Topological Quantum Critical Points in Strong Coupling limits: Global Symmetries and Strongly Interacting Majorana Fermions

TL;DR

This paper investigates strong coupling limits of topological quantum critical points, revealing how global symmetries influence the nature of phase transitions and identifying new fixed points involving Majorana fermions and emergent bosons.

Contribution

It characterizes the strong coupling fixed points of TQCPs in various dimensions, highlighting the role of symmetries and emergent particles in transition termination and critical behavior.

Findings

Strong coupling fixed points can be supersymmetric or conformal invariant.

Transition lines are terminated by fixed points involving Majorana fermions and bosons.
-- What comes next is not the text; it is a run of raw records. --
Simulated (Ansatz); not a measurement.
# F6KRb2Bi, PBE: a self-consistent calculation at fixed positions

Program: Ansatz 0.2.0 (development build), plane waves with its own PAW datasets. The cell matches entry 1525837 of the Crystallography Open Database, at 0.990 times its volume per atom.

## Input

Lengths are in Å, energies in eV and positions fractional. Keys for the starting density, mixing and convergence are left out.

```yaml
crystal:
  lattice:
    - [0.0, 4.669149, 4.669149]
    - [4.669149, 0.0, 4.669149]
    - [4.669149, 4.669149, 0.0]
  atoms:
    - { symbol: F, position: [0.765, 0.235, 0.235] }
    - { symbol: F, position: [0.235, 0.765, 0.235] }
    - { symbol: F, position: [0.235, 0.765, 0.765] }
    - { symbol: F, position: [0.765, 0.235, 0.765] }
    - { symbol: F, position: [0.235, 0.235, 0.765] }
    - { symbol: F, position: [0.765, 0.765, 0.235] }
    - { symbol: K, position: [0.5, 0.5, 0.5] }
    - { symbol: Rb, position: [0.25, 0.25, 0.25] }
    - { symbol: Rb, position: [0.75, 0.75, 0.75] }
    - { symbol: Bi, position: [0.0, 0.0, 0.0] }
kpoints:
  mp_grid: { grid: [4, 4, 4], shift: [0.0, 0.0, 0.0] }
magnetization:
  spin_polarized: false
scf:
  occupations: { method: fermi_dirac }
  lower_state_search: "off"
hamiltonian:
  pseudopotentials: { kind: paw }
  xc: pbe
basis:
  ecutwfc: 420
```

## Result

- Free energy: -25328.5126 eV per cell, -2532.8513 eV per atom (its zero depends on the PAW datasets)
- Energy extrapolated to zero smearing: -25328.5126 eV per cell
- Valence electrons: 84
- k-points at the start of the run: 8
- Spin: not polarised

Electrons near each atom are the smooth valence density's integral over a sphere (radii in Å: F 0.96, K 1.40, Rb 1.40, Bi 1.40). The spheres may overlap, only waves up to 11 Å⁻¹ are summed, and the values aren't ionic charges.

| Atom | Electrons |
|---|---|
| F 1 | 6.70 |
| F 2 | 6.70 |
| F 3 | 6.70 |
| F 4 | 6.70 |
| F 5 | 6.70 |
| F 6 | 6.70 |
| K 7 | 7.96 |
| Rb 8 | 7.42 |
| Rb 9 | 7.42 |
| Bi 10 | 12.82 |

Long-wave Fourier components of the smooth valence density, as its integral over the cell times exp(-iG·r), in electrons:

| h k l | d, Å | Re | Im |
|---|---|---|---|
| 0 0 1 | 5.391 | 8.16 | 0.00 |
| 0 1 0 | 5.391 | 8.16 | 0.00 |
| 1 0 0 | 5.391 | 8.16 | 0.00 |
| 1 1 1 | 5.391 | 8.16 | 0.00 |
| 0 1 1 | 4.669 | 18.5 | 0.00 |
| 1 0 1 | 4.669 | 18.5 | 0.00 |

First-order transitions occur when protecting symmetries are spontaneously broken.

Abstract

In this article, we discuss strong coupling limits of topological quantum critical points (TQCPs) where quantum phase transitions between two topological distinct superconducting states take place. We illustrate that while superconducting phases on both sides of TQCPs spontaneously break same symmetries, universality classes of critical states can be identified only when global symmetries in topological states are further specified. In dimensions $d=2,3$, we find that continuous $(d+1)$th order transitions at weakly interacting TQCPs that were pointed out previously in the presence of emergent Lorentz symmetry can be terminated by strongly interacting fixed points of majorana fields. For $2d$ time reversal symmetry breaking TQCPs, termination points are supersymmetric with ${\mathcal N}=4N_f={1}$ (where $N_f$ is the number of four-component Dirac fermions and ${\mathcal N}$ is the number of two-component real fermions) beyond which transitions are discontinuous first order ones. For $2d$ time reversal symmetric TQCPs without other global symmetries, termination points of $(d+1)$th order continuous transition lines are generically conformal invariant without supersymmetry. Beyond these strong coupling fixed points, there are first-order discontinuous transitions as far as the protecting symmetry is not spontaneously broken but no direct transitions if the protecting symmetry is spontaneously broken in the presence of strong interactions. In $3d$, strong coupling termination points can be further effectively represented by new emergent gapless real bosons weakly coupled with free gapless majorana fermions. However, in $1d$, time reversal symmetric $(d+1)$th continuous transition lines of TQCPs are terminated by simple free majorana fermion fixed points.